That's pretty much true. Based on what I saw, and read, they kinda tried and when they got this close to starting they realized it just wasn't gonna work, but they very likely tried till it was just too obvious. They couldn't FIND that out till the rest of the game was getting on as finished however, that's obvious and makes logical sense.
David Hostetler explained it very well about 8 hours ago... Give it a read it won't hurt (much)
_________________________
Well, there you have if folks. Newsletter #50 makes it painfully clear: "This whole issue comes down to what the vision is of the game we are making..."
Like I said: we entered into this with mutually incompatible visions of the game, we just didn't know it.
And: "Is offline mode an impossible problem, or just unfeasible? It is a creative decision, not wanting to produce an empty game."
This was a choice, not an unavoidable consequence of technical or even budgetary constraints. Braben/FD *CHOSE* not to develop a game that matched the things they originally said which convinced us to give them our money.
Sure, they can mince words about it if they want, to shirk the moral obligation to provide refunds or any kind of recompense to those of us that didn't read between the lines and understand that they were making an online-only, multiplayer-only, DRM-laden game.
Vision can be communicated clearly, early, and unambiguously, and they didn't do that. Many of us have said unequivocally that if this had all started with the tagline, "Elite: MMO", we would've run the other way.

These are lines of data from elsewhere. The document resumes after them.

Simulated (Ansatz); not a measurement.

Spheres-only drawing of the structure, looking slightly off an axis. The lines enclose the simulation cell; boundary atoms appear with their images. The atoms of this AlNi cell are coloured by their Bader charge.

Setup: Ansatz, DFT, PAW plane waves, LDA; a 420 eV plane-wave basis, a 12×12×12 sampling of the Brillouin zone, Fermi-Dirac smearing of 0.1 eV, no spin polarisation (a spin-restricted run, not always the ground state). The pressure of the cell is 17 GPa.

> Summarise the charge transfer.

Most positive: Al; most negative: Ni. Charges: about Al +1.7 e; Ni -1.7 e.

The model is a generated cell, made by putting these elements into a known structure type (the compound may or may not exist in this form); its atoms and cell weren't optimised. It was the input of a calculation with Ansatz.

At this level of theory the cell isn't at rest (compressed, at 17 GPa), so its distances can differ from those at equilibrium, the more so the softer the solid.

How many of us would've opened our wallets if Braben had stated originally that "an offline game is an empty game" and "cloud processing and always-online entertainment benefits everyone"?
They never really committed to or believed in the value of an offline Elite, and it's clear now that at every step it was the runt of the litter for their efforts, if even that.
"Do you now consider Elite: Dangerous to be an MMO? Technically, it has always been."
They were disingenuous about the project from the beginning, and gave lip service to several things in order to secure a higher level of backing than if they'd come clean on their real motives at the onset.
This is so much worse than if they'd really just had to scale the project or postpone some features until a later release. People understand that aspect of game development.
I'm a 15yr veteran software developer (native platform, web, and server) and you don't suddenly discover that you've got a product that can't manifest without significant centralized rack resources and a persistent network connection. They knew with each day they developed that they were entrenching that into the game, and they did so purposefully and without transparency to us regarding the sacrificial consequences it was creating for other promised features.